Skip to content

Enabling GCP resources

Components of your Union data plane will need to connect to and communicate with other resources in your cloud environment such as Cloud Storage, Secret Manager, Artifact Registry, BigQuery, and so forth.

As much as possible, access to the resources you need will be pre-configured by the Union team when they set up your data plane. For example, if you want your task code to have access to a specific Cloud Storage bucket or BigQuery, this can be pre-configured. You just have to inform the team of your specific requirements before the setup process begins.

As your projects evolve, your needs may change. You can always contact the Union team for help enabling additional resources as required.

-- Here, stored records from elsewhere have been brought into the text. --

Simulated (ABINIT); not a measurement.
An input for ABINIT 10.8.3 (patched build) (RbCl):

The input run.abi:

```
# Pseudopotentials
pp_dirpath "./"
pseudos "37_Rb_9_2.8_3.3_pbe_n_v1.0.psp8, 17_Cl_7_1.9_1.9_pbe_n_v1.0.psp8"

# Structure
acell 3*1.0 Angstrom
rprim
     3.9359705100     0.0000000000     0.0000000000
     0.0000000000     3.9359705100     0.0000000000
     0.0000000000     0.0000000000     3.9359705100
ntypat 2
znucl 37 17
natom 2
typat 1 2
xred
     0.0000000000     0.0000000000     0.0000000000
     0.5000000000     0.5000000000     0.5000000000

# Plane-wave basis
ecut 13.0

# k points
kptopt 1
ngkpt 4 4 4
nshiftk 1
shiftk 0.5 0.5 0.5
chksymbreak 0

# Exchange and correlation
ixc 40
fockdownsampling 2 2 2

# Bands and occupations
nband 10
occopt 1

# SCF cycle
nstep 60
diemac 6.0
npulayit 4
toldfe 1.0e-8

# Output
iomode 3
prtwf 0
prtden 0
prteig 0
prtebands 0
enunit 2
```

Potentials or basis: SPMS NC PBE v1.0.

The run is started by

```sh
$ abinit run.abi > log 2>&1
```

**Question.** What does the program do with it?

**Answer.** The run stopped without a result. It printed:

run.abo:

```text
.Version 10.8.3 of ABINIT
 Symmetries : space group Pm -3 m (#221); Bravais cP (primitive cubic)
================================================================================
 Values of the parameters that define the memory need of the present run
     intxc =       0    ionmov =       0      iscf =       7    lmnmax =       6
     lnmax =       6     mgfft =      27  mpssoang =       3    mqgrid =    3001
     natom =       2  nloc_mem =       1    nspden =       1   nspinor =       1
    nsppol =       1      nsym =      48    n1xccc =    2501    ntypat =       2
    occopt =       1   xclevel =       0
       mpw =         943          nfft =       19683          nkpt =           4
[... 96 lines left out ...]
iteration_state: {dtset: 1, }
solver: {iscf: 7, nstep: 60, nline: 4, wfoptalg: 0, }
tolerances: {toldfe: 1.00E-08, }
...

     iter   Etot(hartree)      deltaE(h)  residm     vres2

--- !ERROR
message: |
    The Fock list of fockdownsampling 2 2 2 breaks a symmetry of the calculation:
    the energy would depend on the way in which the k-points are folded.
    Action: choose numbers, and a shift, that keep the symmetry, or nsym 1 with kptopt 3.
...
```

There are also some cases where you may want to configure things on your own.Below we give a general overview of these self-configuration options.The sub-pages of this section give examples for specific resources.

Types of access

Broadly speaking, there are two categories of access that you are likely to have to deal with:

  • Infrastructure access: Enabling access to a resource for your data plane infrastructure. The most common case occurs when you are using Artifact Registry for your task container images and it resides in a project other than the one containing your data plane. In that case, some configuration is required to enable the Union operator on your data plane to pull images from the registry when registering your workflows and tasks. If you are using an Artifact Registry instance within the same project as your data plane, then access is enabled by default and no further configuration is needed.
  • Task code access: Enabling access to a resource for your task code. For example, your task code might need to access Cloud Storage or Secret Manager at runtime. This involves granting permission to a Google Service Account (GSA) that is attached to the Kubernetes cluster within which your task code runs.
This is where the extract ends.